Making through drawing

Drawing, doodling, sketching, charting, diagramming, whatever it is that puts your pen(cil) to paper is a ubiquitous, necessary, and sometimes overlooked feature of making things and makerspaces. I’d like to take a moment to sing its praises, from the perspective of someone tasked with helping others’ ideas get from concept to reality.

over-the-shoulder photograph of a student, sketching a scene from a photograph on a wood table
Katie Schmalz drawing it as she sees it

A few weeks ago, architect Lola Sheppard visited Whittier Hall and the Makerspace as part of Studio Art’s visiting speakers series — and speaking as lapsed architect myself (and a long-time fan of her work), something she said truly resonated with me: “if I can’t draw it, I can’t explain it.” This was a different version of the “If you can’t draw it, you can’t build it” adage I often heard as an architect that seemed to get closer to the point of drawing for me.

a pencil sketch of elevations of a piece of furniture, vaguely japanese mid-century style.
“loose” dimensions for a table

Drawing is a language that moderates our verbal conversations with our physical fabrications — it’s a means to an end of explaining something visually but it’s also a medium itself for the unique and explicit expression of your ideas. At least 75% of the brainstorm sessions I have with students about a project they’re working on involve us breaking out graph paper and mechanical pencils (Paper Mate Sharpwriters, of course) — so, draw!
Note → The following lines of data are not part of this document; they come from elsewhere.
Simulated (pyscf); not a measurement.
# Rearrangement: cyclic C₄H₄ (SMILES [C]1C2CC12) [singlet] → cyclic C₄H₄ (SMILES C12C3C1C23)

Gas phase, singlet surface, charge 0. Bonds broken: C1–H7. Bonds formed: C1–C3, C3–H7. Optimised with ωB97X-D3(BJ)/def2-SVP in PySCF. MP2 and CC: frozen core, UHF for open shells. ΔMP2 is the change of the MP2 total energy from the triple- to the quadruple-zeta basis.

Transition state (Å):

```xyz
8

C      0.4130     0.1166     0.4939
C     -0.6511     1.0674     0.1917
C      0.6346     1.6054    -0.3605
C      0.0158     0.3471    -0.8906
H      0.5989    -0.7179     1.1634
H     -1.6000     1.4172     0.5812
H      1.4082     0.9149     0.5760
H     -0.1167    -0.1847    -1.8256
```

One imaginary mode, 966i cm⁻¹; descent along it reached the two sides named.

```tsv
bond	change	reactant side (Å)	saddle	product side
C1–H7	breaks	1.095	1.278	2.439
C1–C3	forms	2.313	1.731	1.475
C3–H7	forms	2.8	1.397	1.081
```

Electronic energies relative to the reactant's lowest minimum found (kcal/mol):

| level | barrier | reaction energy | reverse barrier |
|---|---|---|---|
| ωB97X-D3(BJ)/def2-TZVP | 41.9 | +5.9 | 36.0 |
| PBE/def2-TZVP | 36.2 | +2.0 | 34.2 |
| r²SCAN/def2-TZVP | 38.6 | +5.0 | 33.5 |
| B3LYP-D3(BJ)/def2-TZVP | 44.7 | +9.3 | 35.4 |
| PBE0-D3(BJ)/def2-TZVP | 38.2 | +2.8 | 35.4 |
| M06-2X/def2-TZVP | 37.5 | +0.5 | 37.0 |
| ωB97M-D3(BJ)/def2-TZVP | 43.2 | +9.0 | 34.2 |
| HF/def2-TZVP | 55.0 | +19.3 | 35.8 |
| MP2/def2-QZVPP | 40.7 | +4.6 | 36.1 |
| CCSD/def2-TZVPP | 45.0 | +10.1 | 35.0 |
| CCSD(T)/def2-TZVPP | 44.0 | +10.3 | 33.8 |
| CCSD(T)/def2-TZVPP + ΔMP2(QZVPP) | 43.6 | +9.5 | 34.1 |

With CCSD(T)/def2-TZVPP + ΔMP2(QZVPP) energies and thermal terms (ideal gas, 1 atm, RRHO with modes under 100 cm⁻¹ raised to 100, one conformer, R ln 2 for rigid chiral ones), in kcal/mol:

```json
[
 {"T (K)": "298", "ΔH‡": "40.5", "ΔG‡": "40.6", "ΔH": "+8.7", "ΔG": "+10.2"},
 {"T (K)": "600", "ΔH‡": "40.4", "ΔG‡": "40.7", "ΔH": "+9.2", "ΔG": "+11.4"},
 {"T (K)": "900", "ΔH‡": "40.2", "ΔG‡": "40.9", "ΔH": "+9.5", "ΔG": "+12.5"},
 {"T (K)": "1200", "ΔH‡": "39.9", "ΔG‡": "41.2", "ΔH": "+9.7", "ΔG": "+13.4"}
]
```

a group of small plywood shapes hanging on a flat wall, all carved into various amusing, monstrous faces and drawn on with markers and paint
plywood sketches

Draw what you see, draw what you can’t see. Sketch out multiple views of what you want to make, draw a diagram or a flow chart of the abstract ideas you’re trying to include or embody in your project. Draw clumsy and loose, then draw controlled and precise. Find your voice on paper–you don’t need to be “good” at it–and then see what the 2D version of your idea reveals.

See you in the makerspace! We have pens and paper.